Being Green: China’s Economics of Recycling

About 70% of the world’s plastic went to China until 2018. While China has been buying the recycling and waste of countries like the UK, Japan, and the United States for decades, policy implementation has been discussed that will no longer allow the US to be the sixth largest exporter of scrap and recyclable waste to China as of 2018. This has historically been a profitable industry for China due to the cheap fare of return shipping. 

As Chinese shipping containers delivered goods to the United States, the empty containers would need to be transported back. By enabling these ships to be full of recycling material that would ultimately end up in U.S. landfills, China was better able to accommodate the influx of plastic and paper materials from the United States and Europe, and sort them into usable goods. 

China for quite some time had a paper shortage through the 1990s. With a lack of raw materials, most paper was fashioned out of rice, bamboo or grain. As China’s economy began to rapidly grow, a woman, Zhang Yin noticed a hole in the market and decided to invest her $4,000 into a paper-trading company, Nine Dragons Paper. By 2010, Nine Dragons had a market value of $5 billion. 

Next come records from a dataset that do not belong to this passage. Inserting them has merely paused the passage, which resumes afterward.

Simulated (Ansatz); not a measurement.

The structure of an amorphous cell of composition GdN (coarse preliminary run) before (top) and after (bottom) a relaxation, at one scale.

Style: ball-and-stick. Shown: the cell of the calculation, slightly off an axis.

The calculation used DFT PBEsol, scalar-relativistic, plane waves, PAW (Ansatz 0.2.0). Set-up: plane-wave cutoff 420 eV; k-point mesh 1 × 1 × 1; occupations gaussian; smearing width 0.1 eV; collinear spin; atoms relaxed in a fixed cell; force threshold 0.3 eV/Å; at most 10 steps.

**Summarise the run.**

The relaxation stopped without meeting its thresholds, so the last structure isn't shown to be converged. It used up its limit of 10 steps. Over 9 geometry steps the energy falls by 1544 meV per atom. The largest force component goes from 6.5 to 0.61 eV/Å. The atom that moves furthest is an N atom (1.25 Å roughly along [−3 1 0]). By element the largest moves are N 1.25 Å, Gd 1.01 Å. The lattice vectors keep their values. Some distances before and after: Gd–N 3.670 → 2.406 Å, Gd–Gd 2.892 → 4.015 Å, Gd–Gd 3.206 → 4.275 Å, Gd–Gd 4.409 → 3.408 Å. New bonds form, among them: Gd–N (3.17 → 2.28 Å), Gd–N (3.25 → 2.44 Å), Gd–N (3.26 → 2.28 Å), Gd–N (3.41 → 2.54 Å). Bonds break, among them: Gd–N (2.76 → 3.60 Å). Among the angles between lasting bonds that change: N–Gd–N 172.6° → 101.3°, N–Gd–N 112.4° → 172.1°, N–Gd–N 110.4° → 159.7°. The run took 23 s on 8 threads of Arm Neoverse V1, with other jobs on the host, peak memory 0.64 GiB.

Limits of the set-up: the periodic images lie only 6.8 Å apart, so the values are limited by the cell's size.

While China would ideally like to  continue to buy the recycling to harvest less raw resources and provide a more sustainable solution, “the government told the WTO that it had found large amounts of dirty and hazardous material mixed with solid waste, leading to serious environmental pollution.” It’s no longer profitable to clean that scrap, and instead, many cities from the UK, US, and Japan are forced to start burning that trash. 

This decade was the first in which we have globally surpassed 400 ppm of carbon dioxide in the atmosphere. A large portion of this has occurred within the last half a century, and processes like burning trash, don’t help. Globally, about 40% of the world’s trash is burned as opposed to be recycled or reused. As the US produces about 30% of the world’s waste despite comprising only 5% of the world’s population, we can see that this number is planning to go up significantly without the opportunity to recycle the US’ and other productive countries’ waste. 

Recently, while social and environmental policies were meant to take a backseat to economic power, Chinese citizens’ health became the primary internal push to incorporate sustainable solutions into China’s future. Many provinces struggle with air pollution, clean water, unsafe living conditions, and fast-tracked industrial solutions to support the growing population. The World should not allow their trash to be out of sight and out of mind, but take an active approach to climate change and global citizen’s health. 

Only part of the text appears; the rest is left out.